Supreme Court hints at referring sedition case to 7-judge bench
A proposed law has effectively retained sedition as a crime under a different name and with an expansive definition.
New Delhi The Supreme Court on Wednesday hinted at referring a clutch of petitions questioning the validity of the sedition law prescribed under Section 124A of the Indian Penal Code (IPC) directly to a Constitution bench of seven judges instead of first listing it before a five-judge bench.
In September, the court said that the matter should be placed before the Chief Justice of India (CJI) on the administrative side for setting up a Constitution bench with appropriate strength of judges, even as it rejected the Union government’s request to defer scrutinising the penal provision because a new law on the subject was in the pipeline.
A proposed law, which was introduced by the Centre in the Lok Sabha on August 11 and was subsequently referred to a parliamentary panel, has effectively retained sedition as a crime under a different name and with an expansive definition. The home affairs panel, in its report that was adopted earlier this month, approved of the new provisions, stating it “compliments the government in deleting the term ‘sedition’ from criminal law by rephrasing it without compromising the security of the State”. The new law is likely to be passed in the upcoming winter session of Parliament.

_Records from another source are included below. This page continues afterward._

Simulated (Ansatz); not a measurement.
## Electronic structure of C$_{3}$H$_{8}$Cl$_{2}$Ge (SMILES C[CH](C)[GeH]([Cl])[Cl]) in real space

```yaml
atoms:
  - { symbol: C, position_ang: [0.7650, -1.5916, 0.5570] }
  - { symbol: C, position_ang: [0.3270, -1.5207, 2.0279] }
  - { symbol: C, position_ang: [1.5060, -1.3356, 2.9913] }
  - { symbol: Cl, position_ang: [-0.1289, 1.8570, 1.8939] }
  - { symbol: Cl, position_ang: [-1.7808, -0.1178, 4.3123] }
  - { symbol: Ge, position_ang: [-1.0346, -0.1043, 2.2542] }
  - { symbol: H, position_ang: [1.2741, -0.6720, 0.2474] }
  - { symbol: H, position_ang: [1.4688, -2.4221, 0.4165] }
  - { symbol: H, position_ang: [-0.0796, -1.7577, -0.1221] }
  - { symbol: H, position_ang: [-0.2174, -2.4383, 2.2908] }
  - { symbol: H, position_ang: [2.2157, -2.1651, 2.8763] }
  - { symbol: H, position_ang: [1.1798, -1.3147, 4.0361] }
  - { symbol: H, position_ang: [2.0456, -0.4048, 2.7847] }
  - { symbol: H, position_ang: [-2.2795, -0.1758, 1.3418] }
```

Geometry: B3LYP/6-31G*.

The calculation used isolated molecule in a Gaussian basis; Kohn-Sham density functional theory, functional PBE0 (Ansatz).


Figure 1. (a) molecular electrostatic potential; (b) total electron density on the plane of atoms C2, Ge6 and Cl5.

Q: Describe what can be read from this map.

On Tuesday, when the case came up before the bench, comprising CJI Dhananjaya Y Chandrachud and justices JB Pardiwala and Manoj Misra, it was pointed out that the issue ought to be referred to a seven-judge bench since a previous judgment that had affirmed the legality of Section 124A was delivered by a five-judge bench. A 1962 judgment by a five-judge bench in Kedarnath Singh vs State of Bihar had upheld Section 124A. To be sure, only a larger bench can review or overrule a previous judgment.
“We are pressing for a seven-judge bench as this would require reconsidering the decision in the Kedarnath case,” senior counsel Gopal Sankaranarayanan, appearing for one of the petitioners in the matter, submitted. He added that if the case were to first come up before a five-judge bench, the decision by another five-judge bench in 1962 would again come up as a preliminary issue.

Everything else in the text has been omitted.